DUTCH LEADER APOLOGIZES FOR SLAVE TRADE HISTORY
Prime Minister Mark Rutte of the Netherlands on Monday formally apologized on behalf of his government for the country’s role in abetting, stimulating, preserving and profiting from centuries of slave trading.
“For hundreds of years, people were made merchandise, exploited and abused in the name of the Dutch state,” Rutte said. He also said Dutch governments had not done enough to acknowledge that slavery had had lasting negative effects since it was abolished in the Dutch colonies in 1863.
“We’re not doing this just to come clean,” Rutte said. “We’re not doing this to leave history behind us.”

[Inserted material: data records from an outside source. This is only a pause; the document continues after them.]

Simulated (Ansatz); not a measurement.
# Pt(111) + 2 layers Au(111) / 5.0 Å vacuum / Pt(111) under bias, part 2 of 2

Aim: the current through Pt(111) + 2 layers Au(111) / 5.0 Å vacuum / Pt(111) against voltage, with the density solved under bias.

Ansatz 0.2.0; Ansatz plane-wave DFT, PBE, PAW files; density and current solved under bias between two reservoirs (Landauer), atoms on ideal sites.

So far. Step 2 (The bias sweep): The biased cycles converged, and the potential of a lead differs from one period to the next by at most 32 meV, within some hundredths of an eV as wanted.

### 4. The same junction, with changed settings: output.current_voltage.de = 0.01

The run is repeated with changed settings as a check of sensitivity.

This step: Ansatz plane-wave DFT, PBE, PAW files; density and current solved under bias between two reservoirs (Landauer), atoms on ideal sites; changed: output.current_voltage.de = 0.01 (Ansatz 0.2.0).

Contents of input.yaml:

The run-up to Rutte’s apology was fraught, with multiple groups of descendants saying that the government had not consulted them and that the occasion lacked any significance.
“This apology marks a historic moment,” said Pepijn Brandon, a professor of global economic and social history at the Free University of Amsterdam who has studied 18th-century Atlantic slavery for the Dutch economy. But, he added, “they couldn’t have been prepared any worse.”
Armand Zunder, the chair of the National Reparations Commission of Suriname, said the speech did not go far enough.
“What was completely missing from this speech is responsibility and accountability,” he said.
July 1 marks 150 years since the end of slavery in the Dutch colonies, and next year was declared a national year of remembrance. Part of the reason the apology happened Monday, Rutte said, was because he wanted to do it before the start of the official commemorations.